Cut Sports, Advance Academics
**The Edvocate is pleased to publish guest posts as way to fuel important conversations surrounding P-20 education in America. The opinions contained within guest posts are those of the authors and do not necessarily reflect the official opinion of The Edvocate or Dr. Matthew Lynch.**
A guest post by Edgar Wilson
We need to get sports out of schools.
As an extra-curricular, sports should already be distinct from academics, but that hasn’t remotely stopped athletic programs from asserting dominance in and out of the classroom. The problem is most pronounced in tertiary education, where university budgets—and, by extension, student fees and tuition—are being coopted to support legacy athletic programs, most notably football.
Football programs—at least in the current conception—are a losing investment for most schools. Maintaining a diversity of athletic options is expensive, and is clearly not supported by the broadcast and viewership patterns of American sports fans. In the US, we want our football, and we want our basketball, and we want it for free.
These same consumer forces upsetting other pillars of the entertainment industry—music, movies, television—are beginning to cripple cable: streaming services.
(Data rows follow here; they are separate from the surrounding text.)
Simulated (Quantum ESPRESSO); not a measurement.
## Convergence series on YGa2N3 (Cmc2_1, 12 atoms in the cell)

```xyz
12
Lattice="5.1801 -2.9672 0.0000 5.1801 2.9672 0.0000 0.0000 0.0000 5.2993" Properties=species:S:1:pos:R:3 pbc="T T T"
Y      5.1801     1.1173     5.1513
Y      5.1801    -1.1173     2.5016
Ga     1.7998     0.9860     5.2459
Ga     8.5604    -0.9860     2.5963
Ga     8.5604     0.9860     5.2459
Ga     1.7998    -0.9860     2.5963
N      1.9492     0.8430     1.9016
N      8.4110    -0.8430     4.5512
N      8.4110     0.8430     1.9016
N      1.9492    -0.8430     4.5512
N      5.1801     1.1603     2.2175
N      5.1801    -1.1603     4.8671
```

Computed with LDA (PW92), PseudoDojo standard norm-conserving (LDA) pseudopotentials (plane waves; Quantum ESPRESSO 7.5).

Disney has been making headlines since the release of its new Star Wars sequel not only because of the record-breaking box office numbers the film is generating, but because the company is still managing to bleed money due to decreasing cable subscriptions, a pattern that undermines the value of its ESPN channels, and the associated advertising revenues.
Broadcasting college sports just can’t guarantee the same returns that made it such a popular money-maker in the past.
Beyond the backwards financial machinations of college sports, there is the fact that, overwhelmingly, K-12 sports are falling into a pay-to-play format that is fundamentally exclusionary. What merit can a sports program have as an avenue for poor or at-risk students to access college, if the cost of participation already bars them from playing in high school?
Yet at the collegiate level, sports teams have become the tent pole holding up the entire institution:
- Rather than marketing the university based on academics, professional outcomes, research opportunities or expert faculty, their record of athletic accomplishment gets the most publicity
- Individual payouts are larger (yet fewer) for athletic scholarships, creating a competitive, high-stakes sports culture that trickles down through secondary and even primary school programs
- Universities must compete in terms of funding, event games, and spectacle in addition to competing on the field of play
In short, the whole mission and focus of universities pivots to accommodate athletics with increasing urgency.
Compromise abounds—even the United States Naval Academy, which graduates over a thousand students with Bachelor of Science degrees while simultaneously training them as officers for the U.S. Navy every year, has augmented its historically high standards to allow its student athletes to compete at the same level as schools lacking its demanding duel mission. Ditto for West Point.
Beyond lowering the bar for education itself, the troubling school-sports marriage is proving hazardous to the health of student athletes—at every level and age cohort.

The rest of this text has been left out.